PENNA. DEPT. OF TRANSP. v. DURKIN, 22 Pa. Commw. 492 (1976)

349 A.2d 791

Commonwealth of Pennsylvania, Department of Transportation v. James J. Durkin, Jr., Appellant.

Commonwealth Court of Pennsylvania.Argued October 9, 1975
January 5, 1976.

Motor vehicles — Suspension of motor vehicle operator’s license — The Vehicle Code, Act 1959, April 29, P.L. 58 — Proof of conviction — Payment of fine — Admission — Collateral attack.

1. A conviction justifying suspension of a motor vehicle operator’s license under The Vehicle Code, Act 1959, April 29, P.L. 58, may be proved by the Commonwealth through evidence that the fine and costs were paid constituting an admission, thus eliminating

Page 493

the need for producing certified documents establishing the conviction. [493-4-5]

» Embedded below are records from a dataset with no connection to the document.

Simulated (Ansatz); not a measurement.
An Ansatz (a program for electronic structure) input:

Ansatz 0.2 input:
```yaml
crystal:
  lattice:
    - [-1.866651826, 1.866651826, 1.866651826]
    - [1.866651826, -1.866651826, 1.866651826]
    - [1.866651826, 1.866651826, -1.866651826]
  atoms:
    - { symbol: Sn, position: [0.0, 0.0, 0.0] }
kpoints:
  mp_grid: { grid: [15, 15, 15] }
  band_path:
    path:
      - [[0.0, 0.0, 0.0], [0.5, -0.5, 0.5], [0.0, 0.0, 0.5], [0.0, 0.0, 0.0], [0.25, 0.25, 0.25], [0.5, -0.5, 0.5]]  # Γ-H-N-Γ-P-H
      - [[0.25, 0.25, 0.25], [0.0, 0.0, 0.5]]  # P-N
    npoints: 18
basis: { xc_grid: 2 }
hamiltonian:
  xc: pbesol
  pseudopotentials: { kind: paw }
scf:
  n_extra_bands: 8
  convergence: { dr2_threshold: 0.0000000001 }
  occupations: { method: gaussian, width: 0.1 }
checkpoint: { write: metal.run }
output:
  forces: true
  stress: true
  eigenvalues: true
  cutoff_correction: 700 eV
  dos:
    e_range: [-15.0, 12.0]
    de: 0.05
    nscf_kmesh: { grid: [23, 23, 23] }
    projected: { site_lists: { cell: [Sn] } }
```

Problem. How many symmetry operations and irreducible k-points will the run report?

2. An attack on a conviction for a traffic violation on the ground that the operator’s spouse paid a fine without his consent must be made in an appeal in that proceeding, not by collateral attack in a subsequent civil proceeding to suspend the license of the operator. [493-4-5]

Argued October 9, 1975, before Judges CRUMLISH, JR., KRAMER, and WILKINSON, JR., sitting as a panel of three.

Appeal, No. 420 C.D. 1975, from the Order of the Court of Common Pleas of Luzerne County in case of Department of Transportation, Commonwealth of Pennsylvania v. James J. Durkin, Jr., No. 10730 of 1974.

Suspension of motor vehicle operator’s license by Secretary of Transportation. Licensee appealed to the Court of Common Pleas of Luzerne County. Appeal dismissed. BROMINSKI, J. Licensee appealed to the Commonwealth Court of Pennsylvania. Held: Affirmed.

Charles A. Shea, III, with him A. Richard Caputo, and Shea, Shea Caputo, for appellant.

John L. Heaton, Assistant Attorney General, with him Anthony J. Maiorana, Assistant Attorney General, Robert W. Cunliffe,
Deputy Attorney General, and Robert P. Kane, Attorney General, for appellee.

OPINION BY JUDGE CRUMLISH, JR., January 5, 1976:

James J. Durkin, Jr., (Durkin) appeals a decision of the Court of Common Pleas of Luzerne County, which sustained the Secretary of Transportation’s thirty day suspension of his driver’s license.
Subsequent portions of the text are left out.